Random Read Performance

Although sequential performance is important, a true staple of any multi-user server is an IO load that appears highly random. For our small block random read test we first fill all drives sequentially, then perform one full drive write using a random 4K pass at a queue depth of 128. We then perform a 3 minute random read run at each queue depth, plotting bandwidth and latency along the way.

Small block random read operations have inherent limits when it comes to parallelism. In the case of all of the drives here, QD1 performance ends up around 20 - 40MB/s. The P3700 manages 36.5MB/s (~8900 IOPS) compared to 27.2MB/s (~6600 IOPS) for the SATA S3700. Even at a queue depth of 8 there's only a small advantage to the P3700 from a bandwidth perspective (~77000 IOPS vs. ~58400 IOPS). Performance does scale incredibly well with increasing queue depths though. By QD16 we see the P3700 pull away, at even as low as QD32 the P3700 delivers roughly 3.5x the performance of the S3700. There's a 70% advantage at QD32 compared to Intel's SSD 910, but that advantage grows to 135% at QD128.

Micron's P420m is incredibly competitive, substantially outperforming the P3700 at the highest queue depth.

Random read latency is incredibly important for applications where response time matters. Even more important for these applications is keeping latency below a certain threshold, what we're looking for here is a flat curve across all queue depths:

And that's almost exactly what the P3700 delivers. While the average latency for Intel's SSD DC S3700 (SATA) sky rockets after QD32, the P3700 remains mostly flat throughout the sweep. It's only at QD128 that we see a bit of an uptick. Even the 910 shows bigger jumps at higher queue depths.

If we remove the SATA drive and look exclusively at PCIe solutions, we get a better idea of the P3700's low latencies:

In this next chart we'll look at some specific numbers. Here we've got average latency (expressed in µs) for 4KB reads at a queue depth of 32. This is the same data as in the charts above, just formatted differently:

Average Latency - 4KB Random Read QD32

The P3700's latency advantage over its SATA counterpart is huge. Compared to other PCIe solutions, the P3700 is still leading but definitely not by as large of a margin. Micron's P420m comes fairly close.
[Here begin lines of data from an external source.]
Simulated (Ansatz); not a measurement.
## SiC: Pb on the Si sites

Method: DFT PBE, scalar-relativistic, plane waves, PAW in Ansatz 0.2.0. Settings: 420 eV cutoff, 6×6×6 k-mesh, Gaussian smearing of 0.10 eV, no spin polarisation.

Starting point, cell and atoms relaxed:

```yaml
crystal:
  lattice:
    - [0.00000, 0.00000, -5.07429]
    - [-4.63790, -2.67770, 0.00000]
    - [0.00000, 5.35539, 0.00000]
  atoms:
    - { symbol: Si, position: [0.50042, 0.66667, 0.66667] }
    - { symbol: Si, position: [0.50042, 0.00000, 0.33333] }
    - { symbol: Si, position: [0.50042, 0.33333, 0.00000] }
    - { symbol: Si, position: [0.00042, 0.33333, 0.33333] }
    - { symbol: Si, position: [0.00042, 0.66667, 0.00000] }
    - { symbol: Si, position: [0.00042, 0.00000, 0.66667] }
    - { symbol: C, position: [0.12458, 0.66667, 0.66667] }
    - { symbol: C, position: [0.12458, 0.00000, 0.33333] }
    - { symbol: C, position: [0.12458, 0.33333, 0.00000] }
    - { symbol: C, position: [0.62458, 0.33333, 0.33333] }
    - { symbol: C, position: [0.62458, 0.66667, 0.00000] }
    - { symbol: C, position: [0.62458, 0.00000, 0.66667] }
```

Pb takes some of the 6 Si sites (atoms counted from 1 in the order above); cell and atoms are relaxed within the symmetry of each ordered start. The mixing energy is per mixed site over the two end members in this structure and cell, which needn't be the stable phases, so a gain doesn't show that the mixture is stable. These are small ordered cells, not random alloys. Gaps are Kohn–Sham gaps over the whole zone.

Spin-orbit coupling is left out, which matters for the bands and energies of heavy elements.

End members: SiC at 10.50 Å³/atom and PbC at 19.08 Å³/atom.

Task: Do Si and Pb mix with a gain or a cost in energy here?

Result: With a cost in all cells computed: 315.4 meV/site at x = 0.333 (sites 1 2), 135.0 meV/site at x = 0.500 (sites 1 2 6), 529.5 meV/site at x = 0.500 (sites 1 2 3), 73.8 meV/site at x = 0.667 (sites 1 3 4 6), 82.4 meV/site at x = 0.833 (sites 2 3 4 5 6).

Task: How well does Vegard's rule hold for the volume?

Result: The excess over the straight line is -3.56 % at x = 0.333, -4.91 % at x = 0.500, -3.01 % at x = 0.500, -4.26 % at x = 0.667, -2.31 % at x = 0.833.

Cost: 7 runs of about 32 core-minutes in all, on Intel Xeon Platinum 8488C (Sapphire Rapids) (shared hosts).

Next up is average latency, but now at our highest tested queue depth: 128.

Average Latency - 4KB Random Read QD128

Micron's P420m definitely takes over here. Micron seems to have optimized the P420m for operation at higher queue depths while Intel focused the P3700 a bit lower. The SATA based S3700 is just laughable here, average completion latency is over 1.6ms.

Looking at maximum latency is interesting from a workload perspective, as well as from a drive architecture perspective. Latency sensitive workloads tend to have a max latency they can't exceed, but at the same time a high max latency but low average latency implies that the drive sees these max latencies infrequently. From an architectural perspective, consistent max latencies across the entire QD sweep give us insight into how the drive works at a lower level. It's during these max latency events that the drive's controller can schedule cleanup and defragmentation routines. I recorded max latency at each queue depth and presented an average of all max latencies across the QD sweet (From QD1 - QD128). In general, max latencies remained consistent across the sweep.

Max Latency - 4KB Random Read

The 910's max latencies never really get out of hand. Part of the advantage is each of the 910's four controllers only ever see a queue depth of 32, so no individual controller is ever stressed all that much. The S3700 is next up with remarkably consistent performance here. The range of values the S3700 had was 2ms - 10ms, not correlating in any recognizable way to queue depth. Note the huge gap between max and average latency for the S3700 - it's an order of magnitude. These high latency events are fairly rare.

The P3700 sees two types of long latency events: one that takes around 3ms and another that takes around 15ms. The result is a higher max latency than the other two Intel drives, but with a lower average latency than both it's still fairly rare.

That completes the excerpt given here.